In a recent paper, Jeffrey Manns (GW Law) and I use a new empirical technique to estimate the value of Delaware corporate law relative to that of other states. We find that the capital markets place little, if any, value on Delaware corporate law, suggesting that Delaware's dominance is instead the result of herding effects and network externalities. You can read the paper here, and the abstract is pasted below:
Delaware dominates the market for company incorporations, which places one of America’s smallest states in charge of determining the corporate governance framework for most public and private companies. The unresolved question is the basis for Delaware’s appeal compared to other states. We set out to test empirically the two leading schools of thought which hold that Delaware’s appeal lies either in its superior legal regime that enhances shareholder value better than other states or in Delaware’s protectionist appeal in adding “managerial value” by entrenching corporate managers at shareholders’ expense. We apply an innovative technique to show empirically that both the “race to the top” and “race to the bottom” schools of thought are based on false assumptions because Delaware law adds no value compared to other states.

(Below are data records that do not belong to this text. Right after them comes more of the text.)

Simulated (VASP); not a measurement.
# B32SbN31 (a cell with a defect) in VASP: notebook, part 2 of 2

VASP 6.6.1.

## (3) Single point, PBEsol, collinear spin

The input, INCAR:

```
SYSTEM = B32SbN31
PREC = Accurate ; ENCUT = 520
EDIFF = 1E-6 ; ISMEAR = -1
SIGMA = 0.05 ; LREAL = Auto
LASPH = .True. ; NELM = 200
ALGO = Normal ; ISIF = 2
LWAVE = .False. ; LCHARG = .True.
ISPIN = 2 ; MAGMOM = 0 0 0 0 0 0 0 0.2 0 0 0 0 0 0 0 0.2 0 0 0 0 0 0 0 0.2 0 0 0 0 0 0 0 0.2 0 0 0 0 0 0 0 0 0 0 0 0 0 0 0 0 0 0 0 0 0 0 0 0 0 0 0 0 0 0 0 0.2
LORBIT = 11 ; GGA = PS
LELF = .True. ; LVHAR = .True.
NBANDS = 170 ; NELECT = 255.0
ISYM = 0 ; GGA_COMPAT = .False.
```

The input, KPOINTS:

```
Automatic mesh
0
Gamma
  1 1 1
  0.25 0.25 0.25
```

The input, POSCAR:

Our “merger reincorporation” approach leverages the fact that each inter-state merger forces the acquirer to assess the merits of Delaware law when choosing the state of incorporation for the surviving company. This fact creates the opportunity to gauge the market’s assessment of the value of Delaware law relative to that of other states by comparing the pre- and post-acquisition value of acquirers and targets in a cross-section of intra- and inter-state mergers. We analyzed an eleven year data set of mergers (from 2001 to 2011) and found that financial markets place no economically consequential value on Delaware law relative to that of other states, which contradicts both of the leading schools of thought. This result suggests that lawyers are engaging in default decision-making based on Delaware’s past preeminence, rather than actively weighing the value-added Delaware and other states offer to their clients. Lawyers appear to turn to Delaware because it is the law they are most familiar with; they assume markets value Delaware law; and they regard Delaware as a safe default which would trigger no pushback from corporate managers. To break up herding effects among lawyers and spur lawyers to assess this opportunity to add value to transactions, we argue policymakers should introduce “shareholder say” on the state of incorporation. Empowering shareholders to vote on retaining or changing the state of incorporation would subject this decision to greater scrutiny and give shareholders the opportunity to address this principal-agent failure. This approach would dampen Delaware-centric herding and foster greater state competition.